From The Fund Manager
The movements in the market have been staggering for the second half of this week and these spectacular drops have yielded the fund an excellent week! In fact, I will be surprised if we can beat this week any time over the next year, but I am willing to try.
Big drops are fantastic for the fund’s performance, but if we could see some growth in the major pairs over the next month, I would be very happy. My main concern with these recent drops is that it is having an effect on the confidence people are feeling toward the crypto infrastructure itself. We will make money on a rally up, too. So, at this stage, I’d prefer a bull market moving forward. With all of that being said, we would of course trade whatever market we are presented with. We know the market doesn’t care about what we would like or about anyone’s predictions.
I am sure many of you have noticed our greater absence from the social media channels this week. This has been due to the complex work load surrounding our new float on the LATOKEN exchange. We have been in discussion with them about our plans for generating more interest and because our planned methods have only been used in the fiat investment sphere. Together, we are making sure it will be in compliance with crypto regulations in major trading countries. As such, we don’t want to give away our game just yet, but once we have the all clear we will execute and inform the community of our strategy.
We are holding a Countinghouse event in Adelaide on the 30th of this month to celebrate the new exchange (and due to popular demand). If you are interested in attending you may find more details here.
Priorities going forward: Audit, audit, audit! We really want the next move from behind the scenes to be getting this audit policy written, pricing secured (for the audit we want done, not just the cheapest possible audit), non-disclosure agreement (NDA) prepared and then the audit executed. Sounds simple enough, but if my experience tells me anything, there will be unexpected things along the way and we will deal with those as the come up; progress not perfection after all.
We want this audit to show more info than the reports as far as how the funds are split up and stored, and how many wallets hold the buyback tokens, and basic calculations showing how the token values are derived. We may include a non-liquid asset value, but it will obviously not affect the liquid calculations of the tokens. We will also not be doing a company audit to accompany the fund audit, mainly due to the company not being a public listed company and it would increase costs pointlessly.

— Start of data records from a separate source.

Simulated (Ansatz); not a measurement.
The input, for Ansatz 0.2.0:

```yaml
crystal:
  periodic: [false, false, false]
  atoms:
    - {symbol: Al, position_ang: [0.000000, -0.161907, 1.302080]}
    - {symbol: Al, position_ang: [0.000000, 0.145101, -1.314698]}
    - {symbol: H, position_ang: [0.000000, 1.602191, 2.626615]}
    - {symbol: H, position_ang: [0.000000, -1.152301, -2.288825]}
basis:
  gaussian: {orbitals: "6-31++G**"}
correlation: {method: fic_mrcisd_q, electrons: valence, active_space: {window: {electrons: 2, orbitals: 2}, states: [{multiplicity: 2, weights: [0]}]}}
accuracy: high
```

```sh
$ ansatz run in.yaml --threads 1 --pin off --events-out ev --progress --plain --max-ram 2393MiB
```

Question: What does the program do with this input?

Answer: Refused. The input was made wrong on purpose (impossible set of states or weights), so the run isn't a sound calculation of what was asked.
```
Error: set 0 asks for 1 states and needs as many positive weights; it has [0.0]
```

More on priorities: We will continue to work on the buyback policy after taking on more feedback, and would like to take into account trading volume on LATOKEN. We have lots of feedback also from the community looking for a market-maker-style consistent liquidity up to a percentage value of the token -- Perhaps using a fixed amount or fraction of profit to be kept in the exchanges for this purpose. These sorts of buyback methods could be employed, but will have an effect on the expected fund performance. What we may look at is doing some calculations and presenting them to the community for feedback. In the hope of setting realistic expectations, I will note that all this will be done after we have got the audit completed.
Please excuse the long letter but there was much to cover. Thank you for taking the time to read the report and have a great weekend. That is all from me for now.
Market Activity Snapshot
Weighted Average: 0.002253987 ETH or USD$0.51 per CHT
Non-Weighted Average: 0.002425000 ETH or USD$0.55 per CHT
Valuation – Jae Jun Method
Fundamental value (sometimes referred to as intrinsic value) is a calculation to determine the actual value of a share, unit or in this case a token when looked at as an investment.
We have chosen the Jae Jun Intrinsic Value Formula. The main reason we like the Jae Jun is because it is one of the most conservative calculations there is.
Now we have kept to how this is traditionally used and that is to base it on a 10 year return, factoring in the yield reducing over time. We have also taken an extra step to be even more conservative on this calculation; Jae Jun reduced the ‘no growth PE ratio’ from 8.5 to 7 but due to the increased volatility in the crypto market we think it is more prudent to reduce this value all the way to 1 (this value operates as a multiplier in the calculation so reducing it to one is very significant in the results the formula we return).